My goal with replacing my stock gas tank was really twofold: on my normal commute I don’t want to have to get gas every day (my range is 100 miles before reserve on the stock tank – about 60 mpg!) and on our long rides with friends I didn’t want to be the one who dictated fuel stops (our friend Janice has about a 150 mile range). The 3.9 buys me 200 miles before reserve. PERFECT. Plus the Clarke 3.9 Gallon tank seemed to require the least mods of the other versions I’d looked at.
The tank itself is a little taller than the stock tank, and it carries fuel in the lower flanges. It ever-so-slightly changes the angle of the front of the seat once it’s all installed but I didn’t find it to be uncomfortable. I sat a teensy bit further back on the seat, I think. Not having man-parts I can’t speak to the reputation of these larger tanks as being “ball busters.”
Steps for installation:
beforehand: rinse out the new tank to get out any junk left over from the making of the tank
1. take off all the side panels and the seat
2. Drain the gas tank from the petcock into a clean gas cannister (there’s no “off” switch on my DRZ petcock – just a reserve, on, and prime.

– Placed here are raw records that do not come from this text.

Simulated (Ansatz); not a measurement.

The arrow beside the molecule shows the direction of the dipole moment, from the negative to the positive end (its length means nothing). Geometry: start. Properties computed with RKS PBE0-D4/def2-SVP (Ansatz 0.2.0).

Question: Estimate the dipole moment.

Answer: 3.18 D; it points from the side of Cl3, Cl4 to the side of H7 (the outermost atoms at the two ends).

3. unscrew and remove the gas tank from the bike
4. unscrew and remove the petcock from the tank
5. put the petcock into the new tank (we had to widen the holes out a little, they were not well drilled out and there were some plastic flaps there that we had to cut away)
6. mount the new tank onto the bike
7. reconnect the petcock, put some gas in and check to make sure there were no leaks
8. start the bike to make sure it works (remember to reconnect the breather hose so you get vacumn – we didn’t do this, and had a few minutes panic until I remembered that this was a common problem with these tank installs – either the hose was forgotten or it was kinked)
9. thread the support wire through the front of the bike and screw it onto the tank
10. put the plastics and seat back on, mounting it onto the gas tank and shoving it into place (the shape of the tank is a little taller in front, so it has to be jimmied in a little bit to make sure you can bolt down the back.
I was surprised at how easy this was! gasoline is intimidating to me, probably because I’m an environmental engineer by day and clean up other people’s fuel spills constantly – but we had no mess and it went together in about an hour. The most significant amount of time was definitely carefully draining the original tank. If I had been better at running out of gas on my way home from work on Friday, we wouldn’t have had to take so long.
You can’t really see it, but the choke knob is covered by the lower flange of the tank. I was worried that after the tank was fully installed we wouldn’t be able to pull the choke out – but it still pops out about 85% of the way, which so far has been good enough. I just have to hook my fingers down underneath the tank to pull it out.
and here’s a picture of the gas tank with the support wire. you can also see how the radiator cap is covered a little by the tank. hopefully we never have to find out if it’s possible to get the cap off without taking the gas tank off again. Getting that fiddly support wire on, by the way, was a real hassle. It’s tight working quarters and it was a real hassle to seat it correctly.